Originally posted by RW26
Hey Cajungeo. I made the pin from the shank of a long drill bit. I believe the size was 7/32". I changed some things that seem to work. 1. I didn't know what to do for the end that the hammer strikes. The little ear that hangs down and catches a part of the reciever as it goes into battery. Looking at other weapons with floating firing pins, I decided to see what would happen without that part on it. 2. The long cutout that allows for the extractor pin to pass by and hold the firing pin in place, I limited it to just about 1/2" . I didn't see the reason for the longer cutout. The firing pin floats back and forth fine. It fits the bolt nicely and in firing the gun it has worked perfect so far.
WHAT YOU ARE DOING IS EXTREMELY DANGEROUS. YOU HAVE DEFEATED AN ESSENTIAL SAFETY FEATURE, AND YOU HAVE AN UNSAFE RIFLE. DO NOT FIRE YOUR RIFLE IN THIS CONFIGURATION.
The firing pin tail is of absolutely crucial importance -- it catches on the helical cut in the safety bridge, which "captures" the firing pin until the bolt rotates into battery (i.e.- achieves lug engagement and lockup). (This is something easy to show to someone, but difficut to explain just in text.)
Right now, your rifle can EASILY fire before the bolt lugs are locked up. If this happens, it is not a malfunction, because you eliminated the part of the system which prevents it from firing out of battery.
The bolt slams a new cartridge into the chamber with considerable force, and it uses a floating (inertial) firing pin, and the firing pin will slam into the next primer EVERY time the gun is fired without the firing pin tail being captured. This happens by inertial alone, it is not a malfunction. Even in normal conditions, primers may be lightly dimpled by the firing pin as they are seated (if you were to extract a chambered round to inspect the primer, some may show this tiny dimple).

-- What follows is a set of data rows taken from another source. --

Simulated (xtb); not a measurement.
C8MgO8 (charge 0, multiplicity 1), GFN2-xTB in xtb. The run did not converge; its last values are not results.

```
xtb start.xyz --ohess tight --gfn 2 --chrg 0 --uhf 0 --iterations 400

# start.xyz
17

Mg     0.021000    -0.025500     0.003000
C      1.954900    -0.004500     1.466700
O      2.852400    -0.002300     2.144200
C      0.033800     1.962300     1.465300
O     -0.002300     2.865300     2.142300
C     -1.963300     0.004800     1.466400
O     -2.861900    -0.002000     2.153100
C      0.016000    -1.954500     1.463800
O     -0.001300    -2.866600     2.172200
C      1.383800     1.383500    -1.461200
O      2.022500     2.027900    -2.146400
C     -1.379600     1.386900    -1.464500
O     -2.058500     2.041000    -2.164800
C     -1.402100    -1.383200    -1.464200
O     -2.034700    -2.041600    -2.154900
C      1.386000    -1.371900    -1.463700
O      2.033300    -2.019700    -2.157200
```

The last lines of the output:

It is ONLY the firing pin tail which prevents an out-of-battery ignition, which will send your bolt flying back at your face and possibly DISINTEGRATE your action. If you are handloading with soft primers (like Federals), or you have one high primer, it could also go off out of battery. If the firing pin sticks forward in the bolt, your Mini WILL go full auto as long as it is stuck. If you trip the trigger early, or it "bump fires", you WILL destroy your rifle. If you spend a few minutes examining how the action works with the normal firing pin, you should be able to figure out how this all works, especially if you drop the hammer with the bolt back and let it follow the bolt forward.
I don't mean to be harsh, but doing this sort of home repair without understanding the mechanism is monumentally stupid. Every little bend, cut, ledge, or other feature is there for a purpose. If you don't understand the reason for some feature, and just eliminate it, you are doing something really dumb which could cost you your eyesight, or worse. PLEASE seek the assistance of a knowledgeable M1/M14 armorer before firing it with ANYTHING changed. Send the bolt to Ruger, and get it done right. If you want to learn more, you can look at the Kuhnhausen manual on Garand-type actions, or Duff books on the M14/M1A.
I'm sorry if this post sounds rude, but you need to clearly understand that
what you have done can maim or kill you, possibly the next time you pull the trigger. This will probably happen if you keep firing it.
Please do not take this lightly. Years ago, in the airplane in a skydiving competiton, I had a conversation with a guy on another team about an item of questionable safety on his gear. He told me "... if I ever had a malfunction, I'd be dead." That night, he saw his last sunset, and the next day, he proved himself right. I watched him fall to his death, and it is not something I am likely to forget in this lifetime.
PULL THE FIRING PIN OUT OF YOUR RIFLE, NOW, AND DESTROY IT so you will not be tempted to fire it. Then send it to Ruger for proper repair.